Gaming Technologies, Business Processes & Web 3.0

Competing in an Interactive Environment

The objectives of web 3.0 focus on democratisation of the internet and allowing control of data to users. On the other hand, the Internet of Things “IoT” focuses on using data to drive decisions in digital transformation.

The issue of opening the floodgates to the granting more CII, businesses processes and gaming technology cases is finely balanced and politically charged. Consequently, at first instance, there is can be a reticence for examiners and examining divisions to stick their heads above the parapet, especially since the language of the UK and EPC statute includes an exclusion for a “scheme, rule or method for performing a mental act, playing a game or doing business, or a program for a computer” as well as the “presentation of information,” but only insofar as the invention relates to any one of these “as such.” We recognise that it is sometimes necessary to play the longer game and so we therefore seed ideas into applications to support the development of lines of arguments that express technical synergy in the implementation details. 

Changing the case law is not something that can be accomplished quickly, but it is inevitable and sometimes necessary. 

We therefore always operate with a degree of pragmatism in advising clients operating in these spheres of activity by providing objective and reasoned advice on success factors, and in the knowledge that cases may be lost whilst the right cases, if not immediately successful, might need to be argued at appeal. 
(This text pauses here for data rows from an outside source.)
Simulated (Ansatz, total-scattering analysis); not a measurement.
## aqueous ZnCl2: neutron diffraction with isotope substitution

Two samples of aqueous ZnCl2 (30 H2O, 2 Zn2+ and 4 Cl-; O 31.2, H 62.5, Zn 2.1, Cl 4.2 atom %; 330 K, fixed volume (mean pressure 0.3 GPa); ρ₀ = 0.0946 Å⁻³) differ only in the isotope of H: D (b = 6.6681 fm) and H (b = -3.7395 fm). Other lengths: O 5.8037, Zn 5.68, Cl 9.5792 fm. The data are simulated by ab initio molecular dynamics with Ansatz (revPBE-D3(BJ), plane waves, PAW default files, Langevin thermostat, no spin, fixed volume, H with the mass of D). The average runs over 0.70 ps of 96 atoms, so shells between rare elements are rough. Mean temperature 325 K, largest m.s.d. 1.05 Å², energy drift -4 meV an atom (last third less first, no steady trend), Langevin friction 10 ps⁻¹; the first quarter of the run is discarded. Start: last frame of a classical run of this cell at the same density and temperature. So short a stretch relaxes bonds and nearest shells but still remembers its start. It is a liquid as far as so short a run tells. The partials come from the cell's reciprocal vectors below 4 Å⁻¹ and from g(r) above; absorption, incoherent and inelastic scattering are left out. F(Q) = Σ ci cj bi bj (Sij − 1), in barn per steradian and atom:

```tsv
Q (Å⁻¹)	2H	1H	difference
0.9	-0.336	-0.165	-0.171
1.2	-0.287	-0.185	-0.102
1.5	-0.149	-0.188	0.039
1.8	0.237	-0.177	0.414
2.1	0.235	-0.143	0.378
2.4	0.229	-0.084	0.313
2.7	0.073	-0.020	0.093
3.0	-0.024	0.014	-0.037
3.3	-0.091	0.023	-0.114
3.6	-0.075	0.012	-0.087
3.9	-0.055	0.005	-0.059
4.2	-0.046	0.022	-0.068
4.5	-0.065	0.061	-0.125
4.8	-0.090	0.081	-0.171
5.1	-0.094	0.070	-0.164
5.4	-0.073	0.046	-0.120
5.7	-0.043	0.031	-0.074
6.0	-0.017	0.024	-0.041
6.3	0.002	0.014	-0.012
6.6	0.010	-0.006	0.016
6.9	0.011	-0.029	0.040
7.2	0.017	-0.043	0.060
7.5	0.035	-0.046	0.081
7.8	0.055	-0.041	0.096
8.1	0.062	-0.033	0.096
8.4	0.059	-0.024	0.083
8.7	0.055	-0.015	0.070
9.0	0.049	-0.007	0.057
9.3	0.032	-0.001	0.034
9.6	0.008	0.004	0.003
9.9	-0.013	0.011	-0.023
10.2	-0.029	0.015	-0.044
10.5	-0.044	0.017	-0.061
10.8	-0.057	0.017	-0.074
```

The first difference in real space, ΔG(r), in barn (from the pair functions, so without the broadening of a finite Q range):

Our approach is always to understand the commercial objectives and the inherent and detailed nature of your invention. We assume nothing and understand that your view of your invention may not tally with ours and that our view may also develop. If we cannot see the technical reasons why data is being processed in a particular way and the benefits achieved by such processing, we will ask the questions to ensure that we build necessary supporting detail into each application. This reflects best practices and follows the directly reported statement from a senior examiner that, ‘when it comes to amendment and support, we see those attorneys who have taken care to understand the invention and those who simply write the claim first based on their own self-belief.’ 

The openness shown by these senior examiners reflects the good and useful lines of communication which we have established.